Dealing with MS SQL Tables that contain Duplicate Rows
July 16, 2003
Every so often, you might have to deal with tables that contain duplicate rows. In one case, you might only need to identify the duplicate rows. In other cases, you might need to remove the duplicate rows. This article will show you some different techniques for dealing with duplicate rows.
Your interpretation of a duplicate row might mean something different then the meaning to someone else. A duplicate row could mean that the data that makes up the key for each row is duplicated on more than one row. Another definition might be every column in a row matches with another row in the same table. I will show you how to find the duplicate rows in both of these cases.
Identifying Duplicate Key Values
One of the first things you will need consider when dealing with duplicates is how to identify the rows that contain duplicate values. To identify duplicates, you need to determine what is considered a duplicate record.

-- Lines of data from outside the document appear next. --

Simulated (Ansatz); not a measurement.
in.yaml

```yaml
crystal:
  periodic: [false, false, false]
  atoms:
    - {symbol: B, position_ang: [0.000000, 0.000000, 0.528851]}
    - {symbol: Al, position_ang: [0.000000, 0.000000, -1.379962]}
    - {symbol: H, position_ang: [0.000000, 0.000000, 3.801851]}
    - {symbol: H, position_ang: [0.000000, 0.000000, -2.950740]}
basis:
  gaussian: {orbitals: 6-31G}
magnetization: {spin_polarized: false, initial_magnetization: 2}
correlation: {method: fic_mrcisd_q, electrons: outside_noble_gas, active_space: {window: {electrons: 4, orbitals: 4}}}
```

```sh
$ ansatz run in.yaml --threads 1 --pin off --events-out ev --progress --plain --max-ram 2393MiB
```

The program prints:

For the purpose of my first example, I will be using the sales table in the pubs database. The sales table has the following columns: stor_id, ord_num, ord_date, qty, payterms, title_id. For this example, let's say a duplicate record is any record that has the same stor_id and ord_num. To identify duplicates sales records I would use the following code:
select stor_id, ord_num , count(*) as 'Num of Dups' from pubs.dbo.sales group by stor_id, ord_num having count(*) > 1
When this code is run I get the following results:
stor_id ord_num Num of Dups ------- -------------------- ----------- 7067 P2121 3 7131 P3087a 4
In this example, I used the HAVING clause in conjunction with the GROUP BY to identify the number of duplicate records. In this case, I only showed the key values (stor_id, and ord_num) associated with the duplicate records along with the number of duplicates. Now in reality these are not duplicate records if you looked at all the columns in the table, but since I said we were only looking at stor_id and ord_num, these are considered duplicates.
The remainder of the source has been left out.